Supreme Court to Hear Case About California’s Tough New Rules on Pork Production

Supreme Court to Hear Case About California’s Tough New Rules on Pork Production
The sun rises behind the U.S. Supreme Court in Washington on Nov. 10, 2020. Alex Brandon/AP Photo
Matthew Vadum
Updated:

The Supreme Court agreed on March 28 to review a voter-approved law in California that bans the sale of pork in the state from hogs raised anywhere in the world unless the animals were raised in a space that exceeds industry norms—a rule that U.S. pork producers say imposes massive new costs on out-of-state farmers.

The case is National Pork Producers v. Ross, court file 21-468.

The National Port Producers Council (NPPC) describes itself as an agricultural organization representing the interests of the $26-billion-per-year U.S. pork industry. Among its members are pig farmers, as well as the entire pork chain and associated businesses, such as veterinarians, pork packers and processors, and other allied businesses that serve the industry.

The high court will look at the so-called dormant commerce clause, or negative commerce clause, in the U.S. Constitution, which, according to the Legal Information Institute, forbids states from “passing legislation that discriminates against, or excessively burdens, interstate commerce.”

The case could have implications reaching well beyond agricultural law. State-level energy and climate regulations have also been challenged under the dormant commerce clause.

In 2008, California voters gave the thumbs-up to Proposition 2, the Prevention of Farm Animal Cruelty Act, which outlawed “gestation crates” for pregnant pigs, cages for egg-laying hens, and veal crates for calves. The measure didn’t, however, forbid sales of food that came from animals confined in prohibited ways. The proposition was approved on a vote of 63.42 percent “yes” to 36.58 percent “no,” Ballotpedia reports.
A decade later, California Proposition 12, the Farm Animal Confinement Initiative, appeared on the ballot in the Golden State on Nov. 6, 2018. The question was approved on a vote of 62.66 percent “yes” to 37.34 percent “no,” according to Ballotpedia.

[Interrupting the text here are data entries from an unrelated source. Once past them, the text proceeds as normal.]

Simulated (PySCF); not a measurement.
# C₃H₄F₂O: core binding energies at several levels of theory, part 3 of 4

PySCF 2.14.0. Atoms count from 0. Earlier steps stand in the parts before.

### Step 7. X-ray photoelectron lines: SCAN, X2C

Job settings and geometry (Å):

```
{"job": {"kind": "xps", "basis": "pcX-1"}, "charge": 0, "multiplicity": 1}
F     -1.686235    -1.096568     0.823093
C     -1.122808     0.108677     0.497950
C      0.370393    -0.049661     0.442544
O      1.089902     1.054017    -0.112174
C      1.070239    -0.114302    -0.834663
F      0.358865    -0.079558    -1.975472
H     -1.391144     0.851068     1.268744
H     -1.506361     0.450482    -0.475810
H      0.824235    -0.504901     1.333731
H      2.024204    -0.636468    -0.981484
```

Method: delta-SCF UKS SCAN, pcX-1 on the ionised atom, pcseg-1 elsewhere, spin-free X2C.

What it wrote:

The initiative establishes “minimum space requirements based on square feet for calves raised for veal, breeding pigs, and egg-laying hens and bans the sale of (a) veal from calves, (b) pork from breeding pigs, and (c) eggs from hens, when the animals are confined to areas below minimum square-feet requirements.”

According to the petition filed by the industry, Proposition 12 makes it a criminal and civil violation “to sell pork in California, unless the pig it comes from was born to a sow—an adult female—that was housed with 24 square feet of space and in conditions that allow the sow to turn around freely without touching her enclosure.”

“Hardly any commercially-bred sows in the United States are housed with 24 square feet of space per sow, even those raised in group pens; and farmers almost universally keep sows in individual pens that do not comply with Proposition 12 during the period between weaning and confirmation of pregnancy, for animal health and business reasons,” the petition states.

It says the proposition is unconstitutional because “it is impermissibly extraterritorial.” California imports 99.87 percent of its pork.

“Because of the nature of the pork industry and its product—a pig progresses through multiple facilities outside California as it is raised, and is processed into many different cuts of meat that are sold across the country—Proposition 12, in practical effect, regulates wholly out-of-state commerce,” the petition states.

It adds that the proposition “requires massive and costly alteration to existing sow housing nationwide, necessitates either reduction of herd sizes or building of new facilities to meet its space mandates, raises prices in transactions with no California connection, drives farms out of business and promotes industry consolidation, and will be policed by intrusive inspections of out-of-state farms conducted by California’s agents.”

The meat-packing industry asked the Supreme Court in North American Meat Institute v. Bonta, court file 20-1215, to preliminarily enjoin Proposition 12’s provisions pertaining to the sale of pork and veal. The federal district court and the U.S. Court of Appeals for the 9th Circuit denied the request, and then the Supreme Court refused to take the case in June 2021.

The Supreme Court is expected to hear oral arguments in the new case in its term that begins in October.